Antonio d’Enrico, called Tanzio da Varallo, was born in about 1580 into a family of painters who had worked for many generations in Lombardy and Piedmont. His father gave him his initial art education and, before he left for Rome, he made his debut works with his brother, also a painter, for the 1600 Jubilee in the province of Vercelli.
Not much is known about his stay in Rome, although he was certainly able to see the works of Caravaggio. These works left a tangible impression on him, as can be seen in the paintings he made for Naples and Abruzzo in the first fifteen years of the 17th century.
Back north by 1616, Tanzio worked on the Sacro Monte of Varallo, where his frescoes reveal his dramatic and anguished interpretation of religious subjects, as well as in several churches in Piedmont and Lombardy.

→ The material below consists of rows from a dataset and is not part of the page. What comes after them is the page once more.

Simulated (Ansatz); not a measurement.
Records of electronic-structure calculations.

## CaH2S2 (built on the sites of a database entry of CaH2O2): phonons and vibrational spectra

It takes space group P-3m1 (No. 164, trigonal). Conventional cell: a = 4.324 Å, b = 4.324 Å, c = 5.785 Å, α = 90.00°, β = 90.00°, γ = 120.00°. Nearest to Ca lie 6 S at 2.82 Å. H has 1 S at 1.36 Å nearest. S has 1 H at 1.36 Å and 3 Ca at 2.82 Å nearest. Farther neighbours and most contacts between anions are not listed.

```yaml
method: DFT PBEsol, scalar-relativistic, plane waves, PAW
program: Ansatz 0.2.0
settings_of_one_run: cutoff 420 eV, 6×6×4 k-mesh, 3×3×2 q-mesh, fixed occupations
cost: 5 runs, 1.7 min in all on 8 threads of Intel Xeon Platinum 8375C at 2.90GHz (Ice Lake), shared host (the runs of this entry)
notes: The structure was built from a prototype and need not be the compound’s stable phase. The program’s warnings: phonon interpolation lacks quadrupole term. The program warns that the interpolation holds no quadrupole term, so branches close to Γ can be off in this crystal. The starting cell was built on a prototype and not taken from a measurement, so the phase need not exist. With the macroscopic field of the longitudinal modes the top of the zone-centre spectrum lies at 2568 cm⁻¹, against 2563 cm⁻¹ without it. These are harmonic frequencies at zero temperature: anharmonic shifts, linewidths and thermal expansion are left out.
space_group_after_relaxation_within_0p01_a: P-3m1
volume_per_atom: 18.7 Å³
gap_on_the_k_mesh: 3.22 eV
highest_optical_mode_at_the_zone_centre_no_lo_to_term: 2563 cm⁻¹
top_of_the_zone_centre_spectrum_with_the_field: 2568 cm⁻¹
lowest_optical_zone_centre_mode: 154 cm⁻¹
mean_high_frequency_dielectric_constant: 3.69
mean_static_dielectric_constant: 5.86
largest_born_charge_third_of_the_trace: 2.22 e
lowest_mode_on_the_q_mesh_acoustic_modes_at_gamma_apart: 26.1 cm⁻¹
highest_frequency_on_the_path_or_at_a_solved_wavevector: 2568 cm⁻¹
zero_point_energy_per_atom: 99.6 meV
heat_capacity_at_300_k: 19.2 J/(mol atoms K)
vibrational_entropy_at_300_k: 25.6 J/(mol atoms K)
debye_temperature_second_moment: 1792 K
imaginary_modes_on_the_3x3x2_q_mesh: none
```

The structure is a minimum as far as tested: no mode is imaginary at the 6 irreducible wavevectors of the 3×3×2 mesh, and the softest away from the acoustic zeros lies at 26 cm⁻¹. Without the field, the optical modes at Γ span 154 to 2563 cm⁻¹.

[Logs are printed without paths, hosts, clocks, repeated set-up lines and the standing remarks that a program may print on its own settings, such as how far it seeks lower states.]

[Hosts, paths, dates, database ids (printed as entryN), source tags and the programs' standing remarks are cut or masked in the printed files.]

After carrying out some important commissions in Milan, Tanzio came into contact with the works of the great Lombard Mannerists: Morazzone in particular, but also Cerano and Procaccini, whose “difficult”, intellectual painting he adopted, blending it with Caravaggio’s naturalism.
This David with the Head of Goliath is possibly the most famous version of a subject the artist repeated a number of times in different compositions, all of them the result of extreme moral exactitude and great austerity of concept.
With its blend of naturalistic elements and an “almost heroic classicism” derived from Milanese painters, this work can be dated to the mid-1620s.